Chronic phone makes life feel less meaningful. Here’s why and how to start breaking the habit.

Like most of us, I’m a little bit addicted to my phone.

Years of chronic phone use has affected my focus⁠. Movies are harder to watch; books are harder to read. It’s difficult to complete a task without checking my notifications at least once. (And usually, much more than that.)

It’s also affected my presence. I sneak quick glances at my email inbox on hikes—on runs—in pauses during conversations with friends.

But I never felt motivated enough to start changing my phone habits until I learned that research shows chronic phone use erodes our sense of meaning⁠.

Here are the four reasons why⁠—and four helpful tools you can use to begin breaking the habit.

🧠 1) Chronic phone use prevents memories from forming deeply.

Your brain needs a few, continuous seconds of focus to turn an experience into long-term memory. But constant phone interruptions break that continuity over and over.¹

As a result, your memories become shallow—and because meaning is built from memory, shallow memories = shallow meaning.


⏰ 2) Chronic phone use fragments your experience of time. 

Every time you check your phone, your brain task-switches⁠—and every time this happens, your brain has to reset its working memory.

If that reset happens thousands of times a day, your internal sense of time starts feeling choppy⁠—like your day happened in pieces instead of an arc.

This really matters, because psychologists who study time have found that a sense of meaning emerges during states of deep absorption and presence.  They call these states “thick time.”²

But when you’re constantly task-switching, you live in “thin time”—a state of speed and forward motion⁠—which makes it harder for meaning to accumulate.


🎨 3) Chronic phone use reduces your emotional landscape from a full palette of color to black and white.

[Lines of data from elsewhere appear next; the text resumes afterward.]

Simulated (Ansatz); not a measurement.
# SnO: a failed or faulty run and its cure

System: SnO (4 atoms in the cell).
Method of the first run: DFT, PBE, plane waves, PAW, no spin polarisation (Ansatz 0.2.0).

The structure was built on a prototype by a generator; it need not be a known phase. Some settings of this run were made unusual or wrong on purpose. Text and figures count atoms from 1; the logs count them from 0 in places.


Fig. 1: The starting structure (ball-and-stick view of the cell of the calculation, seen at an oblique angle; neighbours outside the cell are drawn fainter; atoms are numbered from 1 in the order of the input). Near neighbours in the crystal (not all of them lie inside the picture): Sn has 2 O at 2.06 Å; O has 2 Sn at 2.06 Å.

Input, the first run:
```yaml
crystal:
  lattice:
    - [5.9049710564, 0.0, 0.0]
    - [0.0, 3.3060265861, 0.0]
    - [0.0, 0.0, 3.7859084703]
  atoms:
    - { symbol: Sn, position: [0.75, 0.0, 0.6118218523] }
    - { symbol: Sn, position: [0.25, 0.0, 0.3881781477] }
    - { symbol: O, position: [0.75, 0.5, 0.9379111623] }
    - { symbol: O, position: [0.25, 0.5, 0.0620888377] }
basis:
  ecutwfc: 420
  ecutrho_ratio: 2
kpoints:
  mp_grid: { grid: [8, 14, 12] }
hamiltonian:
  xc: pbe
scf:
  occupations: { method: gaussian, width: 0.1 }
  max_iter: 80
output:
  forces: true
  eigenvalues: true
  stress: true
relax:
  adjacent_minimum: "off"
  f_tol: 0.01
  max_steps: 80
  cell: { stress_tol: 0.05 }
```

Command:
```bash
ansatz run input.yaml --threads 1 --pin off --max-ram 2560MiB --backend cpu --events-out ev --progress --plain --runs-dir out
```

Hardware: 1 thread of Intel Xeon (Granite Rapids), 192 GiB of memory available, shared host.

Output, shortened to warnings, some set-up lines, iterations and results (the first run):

Chronic stimulation—like the kind you get from Instagram notifications, email inbox pings, and endless TikTok doom-scrolls—makes your brain addicted to constant hits of shallow novelty over emotional depth.

It narrows your attention until all you want, constantly, is more—while reducing your sensitivity to subtler emotional states like inspiration, feeling moved, or feeling awe.³

Research shows that accessing awe and wonder is one of the 4 key ways humans find a sense of meaning—but when we’re always on our phones, they’re really rare.


💭 4) Chronic phone use erodes your ability to integrate your experiences.

Non-stop phone use puts your nervous system into an chronically activated state—and in this state, it’s nearly impossible to integrate, and deeply reflect on, your experiences.⁴

When you’re always looking for the next notification, video, or task, your mind can’t slow down enough to metabolize your experiences into insight—and without insight, life feels unprocessed.⁶ As if you’re going through the motions with no deeper meaning.

So what should we do about it?
Here are the 4 steps I’m personally taking.

Chronic phone use and social media addiction are global, systemic issues⁠. These platforms are designed to be addictive⁠—which means that personal habit changes matter, but they can’t be the whole solution.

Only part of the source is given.